In east London, where I live, STA Bikes in Hackney have been teaching parents – particularly mums – and children to ride together for a number of years.
Key member Gail Bristow explains that “our focus is as much on improving people’s lives as it is on cycling,” by means of involving hard-to-reach groups such as those on very low incomes, those from ethnic backgrounds that have less propensity to cycle, and targeting mums to be trained both to ride and then to become cycle instructors themselves.
“They can then be role models for their communities,” says Gail, whose children cycle to the local primary school.
Mums have a huge sway over family travel decision-making. It’s vital to get them cycling confidently so they can deal with traffic and are confident their kids can too
Gail Bristow, member of STA Bikes
Incentives and deterrents
Perceived traffic danger and a lack of cycling skills are not the only problems facing children or parents wishing to cycle. I remember my secondary school days well. Witless timetabling resulted in one day of the week requiring not only my usual school bag bursting with heavy textbooks, but my violin, PE kit and – on the way home – the usually inedible results of home economics.
In addition, the rusty bike sheds of our youth may now seem entirely inadequate for the security requirements of today’s flashy bikes. Or they may even be demolished to make way for something deemed more important – perhaps more staff car parking spaces. Some schools may even ban cycling by pupils altogether.
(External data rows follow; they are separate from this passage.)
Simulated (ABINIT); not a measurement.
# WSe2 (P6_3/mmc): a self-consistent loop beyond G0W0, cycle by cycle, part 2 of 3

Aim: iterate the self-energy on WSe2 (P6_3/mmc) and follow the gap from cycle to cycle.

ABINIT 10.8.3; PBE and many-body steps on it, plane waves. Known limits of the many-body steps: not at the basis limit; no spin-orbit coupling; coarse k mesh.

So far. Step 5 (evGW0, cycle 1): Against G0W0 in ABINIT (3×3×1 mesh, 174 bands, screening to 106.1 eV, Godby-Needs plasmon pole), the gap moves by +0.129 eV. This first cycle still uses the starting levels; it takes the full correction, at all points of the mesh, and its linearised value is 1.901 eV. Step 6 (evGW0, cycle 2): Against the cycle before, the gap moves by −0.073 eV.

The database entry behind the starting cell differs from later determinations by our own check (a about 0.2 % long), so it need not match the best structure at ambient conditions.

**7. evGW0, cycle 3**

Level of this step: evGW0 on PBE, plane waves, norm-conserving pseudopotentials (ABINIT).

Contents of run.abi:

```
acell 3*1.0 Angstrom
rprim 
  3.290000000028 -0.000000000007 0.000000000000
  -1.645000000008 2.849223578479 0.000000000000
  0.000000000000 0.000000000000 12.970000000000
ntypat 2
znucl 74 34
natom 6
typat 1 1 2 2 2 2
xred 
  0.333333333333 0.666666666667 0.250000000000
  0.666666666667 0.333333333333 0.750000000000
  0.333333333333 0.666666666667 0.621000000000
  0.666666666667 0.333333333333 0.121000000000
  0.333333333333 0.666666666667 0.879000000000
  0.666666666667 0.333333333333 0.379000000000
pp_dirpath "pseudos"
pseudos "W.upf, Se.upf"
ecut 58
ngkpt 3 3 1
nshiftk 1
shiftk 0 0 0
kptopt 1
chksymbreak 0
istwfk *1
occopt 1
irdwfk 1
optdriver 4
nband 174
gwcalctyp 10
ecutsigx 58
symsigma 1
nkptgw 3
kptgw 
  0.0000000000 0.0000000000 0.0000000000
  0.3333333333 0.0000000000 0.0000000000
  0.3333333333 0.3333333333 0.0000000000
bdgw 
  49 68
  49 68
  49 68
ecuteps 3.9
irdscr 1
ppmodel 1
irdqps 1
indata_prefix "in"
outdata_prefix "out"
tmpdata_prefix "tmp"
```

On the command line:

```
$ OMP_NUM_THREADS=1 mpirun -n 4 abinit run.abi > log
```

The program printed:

One Hackney secondary school banned cycling in 1982 because a pupil fell off and broke his arm. Schools can’t legally ban pupils cycling on the public highway, but Cycling UK has been involved in numerous cases of schools effectively preventing children from cycling in by banning bikes being chained up on the premises.
Bikeability training
There’s a more fundamental problem. As well as driver behaviour, speed of cars, sheer volume of traffic and a road layout that appears to have completely forgotten about cycling, many children have never been taught to ride properly – or even at all – by their parents.
Parents may have no cycling experience, or perhaps experienced poor cycling tuition. I remember our cycling proficiency volunteer urging us to ‘hug the kerb’ – not very good advice if you want to be seen.
If they are lucky enough to have a bike – many children in inner urban areas don’t own one – it may be cheap, clunky, poorly made, and even badly put together by someone with a lack of skills who’s been tasked with assembling a ‘bike-in-a-box’ from the internet.
These ‘lost generations’ are where Bikeability comes in – cycling proficiency for the 21st century, developed by Cycling UK and others. These professional national standards take both children and adults through the whole process of learning to ride with confidence in a real street environment.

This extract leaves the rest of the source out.